For instance, you may be using a passive splitter device to distribute your signal to several TVs in your house. Or the total cable run from the antenna may exceed 50 feet. These scenarios introduce signal loss in that they augment the noise in your TV line. In such cases, a distribution amplifier may be helpful.
2. Installing an Antenna Rotator
On the other hand, you may find that several transmission towers are spread fairly wide apart (more than 90 degrees) in relation to your position. In such cases, you could get a rotator to point the antenna’s direction to other stations when needed.

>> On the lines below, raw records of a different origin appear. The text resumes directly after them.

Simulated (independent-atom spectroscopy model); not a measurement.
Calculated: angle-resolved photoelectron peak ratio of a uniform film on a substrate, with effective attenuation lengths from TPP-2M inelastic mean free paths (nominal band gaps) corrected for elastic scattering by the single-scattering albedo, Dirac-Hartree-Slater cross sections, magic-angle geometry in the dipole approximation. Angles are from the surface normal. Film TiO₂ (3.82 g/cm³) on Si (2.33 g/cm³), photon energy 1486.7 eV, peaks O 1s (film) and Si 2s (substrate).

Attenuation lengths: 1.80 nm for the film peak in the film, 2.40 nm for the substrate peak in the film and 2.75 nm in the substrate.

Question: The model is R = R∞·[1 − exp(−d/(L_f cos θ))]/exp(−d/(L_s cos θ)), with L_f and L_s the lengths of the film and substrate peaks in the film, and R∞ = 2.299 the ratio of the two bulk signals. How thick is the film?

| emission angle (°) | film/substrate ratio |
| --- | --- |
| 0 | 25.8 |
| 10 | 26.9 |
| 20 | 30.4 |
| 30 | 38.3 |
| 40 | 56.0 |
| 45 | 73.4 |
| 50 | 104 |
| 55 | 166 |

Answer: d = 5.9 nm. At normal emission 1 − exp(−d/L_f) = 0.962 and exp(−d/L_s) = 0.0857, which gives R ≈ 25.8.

Some antennas come with a built-in rotor, like the Vansky Outdoor Amplified HD Antenna. For most antennas though, you’ll need to purchase and install the rotator separately.
3. Combining Antennas
Rather than setting up a rotator, you could purchase and install a second antenna. This option especially makes sense especially if your household has several TVs with family members watching their own programming (a rotator would affect everyone’s reception in this case).
Antenna size is another factor to consider for your installation. Some antennas are relatively small and compact, allowing for easier placement in different areas of your house, such as in the attic.
But they can also be rather large and sprawling, limiting installation possibilities to the roof or on the top of a mast.
As a tradeoff, keep in mind that the larger the antenna, the greater its surface area and corresponding reception power generally.
Step 3: Choose the Location Of the Antenna
Where to Place Your TV Antenna
Finding a good location for your TV antenna can mean the difference between getting only a few channels or receiving all the stations in your area.
Installing an antenna outdoors will always be better (in terms of reception) than putting it inside — whether in your attic or your living room. This is because the structure of your house, such as walls, attic insulation, or a metal roof, introduces interference and weakens signals.
An outdoor antenna will therefore experience less interference, although you might still have local obstacles such as forests and hills to contend with.
When positioning your outdoor antenna, always try to get a clean and direct line of sight to transmission towers if possible, in order to further minimize possible sources of interference.
How High Should You Install an Outdoor Antenna?
Ideally, you should install the antenna around 30 feet off the ground.
Regardless of how high you can install it though, just mount it as high as you can so that it clears the majority of local obstacles in its line of sight.
Remember that if a surrounding house or structure casts a shadow on the antenna, it will likely block or weaken TV signals coming from that direction.
If you’re installing the antenna on a metal roof, I’d advise mounting it on a mast of at least one meter (around 3.3 feet) above the roof to minimize interference.
Look at the Neighbors’ Antennas
Lastly, take a look at where your neighbors’ antennas are pointing. This also gives a good indication of where transmitters are.
Step 4: Prepare the Tools
Get all your tools and parts together before starting the installation. Make sure your tools are in working order and that all the antenna’s parts have been delivered, by cross-referencing these with the antenna installation manual.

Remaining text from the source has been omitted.